The Kaohsiung District Court yesterday convicted two retired Taiwan Garrison Command officers and a former Coast Guard Administration officer of breaching the National Security Act (國家安全法) by spying for China, sentencing them to prison terms of less than four years.
The court said an investigation had found that 60-year-old Tsui Yi-sheng (崔沂生), who was an intelligence officer with the Taiwan Garrison Command, had initiated contact with Chinese state security officials in 2004.
Tsui was found to later have introduced two friends — 58-year-old Yeh Jui-chang (葉瑞璋), who retired from the Coast Guard Administration with a rank equal to colonel, and 59-year-old Lee Ching-hsien (李慶賢), who served in the Taiwan Garrison Command’s Security Service section until he retired as a lieutenant colonel — to Chinese security officials.
The three men were found to have passed classified documents and photographs on troop and weapon deployments by military and coast guard units, as well as top-secret intelligence reports, to Chinese officials from 2007 to 2012, for which they received financial compensation.
“Investigations found that the three defendants betrayed the nation with their espionage activities, despite the fact that our nation had looked after them for many years during their training and active service,” the court said in a statement.

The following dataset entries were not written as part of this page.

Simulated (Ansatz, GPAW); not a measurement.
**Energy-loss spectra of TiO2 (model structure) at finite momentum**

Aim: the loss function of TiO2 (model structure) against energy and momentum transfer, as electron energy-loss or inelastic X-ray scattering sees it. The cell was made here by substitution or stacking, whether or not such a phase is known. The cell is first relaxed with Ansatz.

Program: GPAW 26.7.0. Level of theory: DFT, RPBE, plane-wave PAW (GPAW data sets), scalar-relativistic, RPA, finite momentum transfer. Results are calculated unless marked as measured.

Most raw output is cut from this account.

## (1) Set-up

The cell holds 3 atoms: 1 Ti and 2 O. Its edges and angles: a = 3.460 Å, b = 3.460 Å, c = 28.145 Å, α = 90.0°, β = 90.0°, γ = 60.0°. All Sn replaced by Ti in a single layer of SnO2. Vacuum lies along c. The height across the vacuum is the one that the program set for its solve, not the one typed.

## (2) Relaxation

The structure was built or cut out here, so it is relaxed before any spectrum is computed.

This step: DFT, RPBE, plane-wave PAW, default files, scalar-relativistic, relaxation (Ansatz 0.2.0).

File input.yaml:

Lee was sentenced to three years and six months in prison, Tsui to two years and six months, and Yeh to 12 months.
As it was the first district court ruling, the verdicts can still appealed.
Prosecutors said that Yeh receives a monthly pension of more than NT$70,000 and Lee’s monthly pension is more than NT$50,000, while Tsui does not receive a pension, as he only served seven years on active duty.
Investigators found that Tsui traveled to China for business in 2004, where he became acquainted with a senior Chinese state security official surnamed Zhang (張), who held posts in Shandong Province.
Zhang allegedly asked Tsui to introduce fellow officers and friends who had served in Taiwan’s military, state security or high-level government posts, with the aim of recruiting them to work for China by collecting classified materials.
Investigators found that Tsui had arranged trips in 2007 to China for Lee, and arranged for him to meet Zhang, while Yeh, who had access to top-level classified material at the Coast Guard Administration, was recruited later on.
However, after reviewing dossiers and examining testimony by suspects and persons related to the case, investigators determined that Lee had actually been recruited by Chinese intelligence officials during a visit to China in 2005, when he was introduced to a Chinese official surnamed Wang (王), who was in charge of border security and intelligence in Yunnan Province.
Lee was treated to dinners, banquets and further trips to China after 2005, all reportedly paid for by Wang, after Lee agreed to collect classified military materials and help develop a spy network in Taiwan, investigators said.
Yeh passed on to China reports on weapons and troop deployments around Taiwan’s coastal areas and offshore islands, including details of construction plans by Coast Guard Administration units for islets in the South China Sea controlled by Taiwan, investigators said.